Spotify has plans to let users utilize AI to alter songs
AI music expert François Pachet was hired in 2017 as director of AI research and development to explore how Spotify could use artificial intelligence on the platform. The streamer is finally sharing what they have planned and some musicians will find it very disturbing.
One proposed AI-driven Spotify tool can alter a song’s rhythm and melody. Another can take the harmony of one song and combine it with the melody and rhythm of another.
“You’ll be able to try all sorts of combinations,” Pachet told Forbes “And it’s really fun.”
Fun? There are many creators and rightsholders who will disagree.
User-generated content is crucial to TikTok, YouTube, Facebook, and other social media. But user-generated content on Spotify may be a bridge too far.
There are many hurdles like copyright and the approval of creators, music publishers, labels, and other rightsholders standing between AI-driven music alteration and making it available to Spotify’s 422 million active monthly users.
Then of course there are musicians and songwriters.
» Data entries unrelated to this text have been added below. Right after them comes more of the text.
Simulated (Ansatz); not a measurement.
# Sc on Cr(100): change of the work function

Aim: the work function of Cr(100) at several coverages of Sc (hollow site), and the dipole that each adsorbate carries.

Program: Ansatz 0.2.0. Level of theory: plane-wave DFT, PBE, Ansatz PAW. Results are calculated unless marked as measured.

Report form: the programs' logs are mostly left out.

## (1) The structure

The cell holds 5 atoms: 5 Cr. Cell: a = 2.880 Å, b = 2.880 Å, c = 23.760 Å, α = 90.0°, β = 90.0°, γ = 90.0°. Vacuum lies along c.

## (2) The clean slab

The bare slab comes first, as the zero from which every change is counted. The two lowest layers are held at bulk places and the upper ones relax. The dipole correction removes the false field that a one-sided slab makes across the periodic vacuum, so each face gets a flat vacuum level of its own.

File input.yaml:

Some are already used to sharing stems and encouraging fan-generated mix-ups. Others will find the thought of their music altered or being combined with another creator’s music without their oversight unfathomable.
Bruce Houghton is Founder and Editor of Hypebot and MusicThinkTank and serves as a Senior Advisor to Bandsintown which acquired both publications in 2019. He is the Founder and President of the Skyline Artists Agency and a professor for the Berklee College Of Music.
That would be a really cool feature to implement. I understand the concerns of the rightsholders and artists though. Hopefully, all parties find a path to releasing this feature that is optimal for all.
I think the most viable solution would be that right holders can specify permissions in the metadata whether they would allow such AI-tweaks stated in the article above.